2025.08.10 | The Peace of Wild Things
“The Peace of Wild Things”
A sermon preached at Eden United Church of Christ
in Hayward, California,
on Sunday, August 10, 2025,
by the Rev. Brenda Loreman.
Ninth Sunday after Pentecost
Scripture: Revelation 22:1-5
Copyright © 2025 by Brenda Loreman
Throughout the summer, we’ve been exploring what the trees of the Bible have to say to us about the fruits of the Spirit. Over the last nine weeks, we’ve read from the Psalms and the Prophets; we’ve explored trees in the Torah, olive grafting tips from the Apostle Paul, and watched Zacchaeus climb a tree to see Jesus. We’ve studied the trees of creation in the first book of the Bible, and now we come to the end, and a vision of trees in the book of Revelation. We’ve also heard wonderful testimonies from nine different congregation members who’ve bravely shared their stories about kindness, patience, generosity, faithfulness, joy, love, gentleness, self-control, and peace. Thank you, Aisha, Sam, Yuliana, Jim, Bob, Viki, Jeffra, Jan, and Julio!
And thank you to all of you, who have bravely shared the words on your hearts each week, helping to create a tree here on the pulpit and out in the narthex that has been growing new leaves throughout the summer. We hope that this worship series has and will continue to bear fruit in you.
If you were here last week, today’s scripture may seem suspiciously familiar to you. This image from the last chapter of Revelation, of the river of the water of life, and the tree of life with its twelve kinds of fruit, and its leaves for the healing of the nations, is straight out of the book of Ezekiel and the passage that we read last week. It’s apparent that the author of Revelation, John of Patmos, was intimately familiar with this earlier prophetic text, written nearly seven centuries earlier. I imagine that for John, this image from Ezekiel must have been one that gave him hope and a sense of peace in the midst of the turbulent and violent times in which he lived. It spoke to him of a world restored by God.
For me, this image has echoes of all the trees we’ve studied this summer: I see the tree of Psalm 1, putting down roots by the flowing stream, and the tree that Zacchaeus climbed to find his own healing. I see Isaiah’s trees of the field clapping their hands in joy. And I see the trees of life and knowledge that are at the center of the lush and abundant Garden of Eden.
This image of peace and restoration in Revelation doesn’t bring us back to the Garden of Eden, but instead brings the garden into the city, the place of communal life together. It reminds us that we must live in community with our fellow humans, but we must also never forget that we are part of creation, and it is in the natural world that we find full expression of God’s creativity and love. We must have both to be fully at peace. And for me, at least, it is in the natural world that I feel closest to God and most at peace.
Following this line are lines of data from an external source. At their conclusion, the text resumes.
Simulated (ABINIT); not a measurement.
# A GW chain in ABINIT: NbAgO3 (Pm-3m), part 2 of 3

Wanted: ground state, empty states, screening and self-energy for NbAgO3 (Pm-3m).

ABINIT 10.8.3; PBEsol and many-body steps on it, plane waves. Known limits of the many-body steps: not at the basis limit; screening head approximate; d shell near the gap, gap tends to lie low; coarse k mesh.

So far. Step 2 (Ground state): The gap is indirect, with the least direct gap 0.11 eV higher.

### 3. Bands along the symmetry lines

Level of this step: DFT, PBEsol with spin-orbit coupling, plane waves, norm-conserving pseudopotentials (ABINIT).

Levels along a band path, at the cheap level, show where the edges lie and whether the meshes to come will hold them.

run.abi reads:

One of my favorite poems is by the writer Wendell Berry, a writer and farmer and passionate environmentalist whose work often comments on the intersection of nature and human life. It’s called “The Peace of Wild Things”:
When despair for the world grows in me
and I wake in the night at the least sound
in fear of what my life and my children’s lives may be,
I go and lie down where the wood drake
rests in his beauty on the water, and the great heron feeds.
I come into the peace of wild things
who do not tax their lives with forethought
of grief. I come into the presence of still water.
And I feel above me the day-blind stars
waiting with their light. For a time
I rest in the grace of the world, and am free.
For Berry, who has spent the majority of his adult life living close to the land on a farm, being among “the peace of wild things” is not an escape from reality or the concerns of the world, but rather a powerful reminder of the interconnectedness of our world. Peace can come when we remember that we are creatures among creatures—not separate from God’s creation, but part of it. I know that when I, as Berry says, “rest in the grace of the world,” not only am I filled with peace, but I am better able to offer that peace to others.
Friends, may we seek and find the peace that the Holy Spirit offers, whether that be the peace of wild things, or the peace found in community. And may we carry that fruit of peace into the world, offering it to a world hungry for restoration. Amen.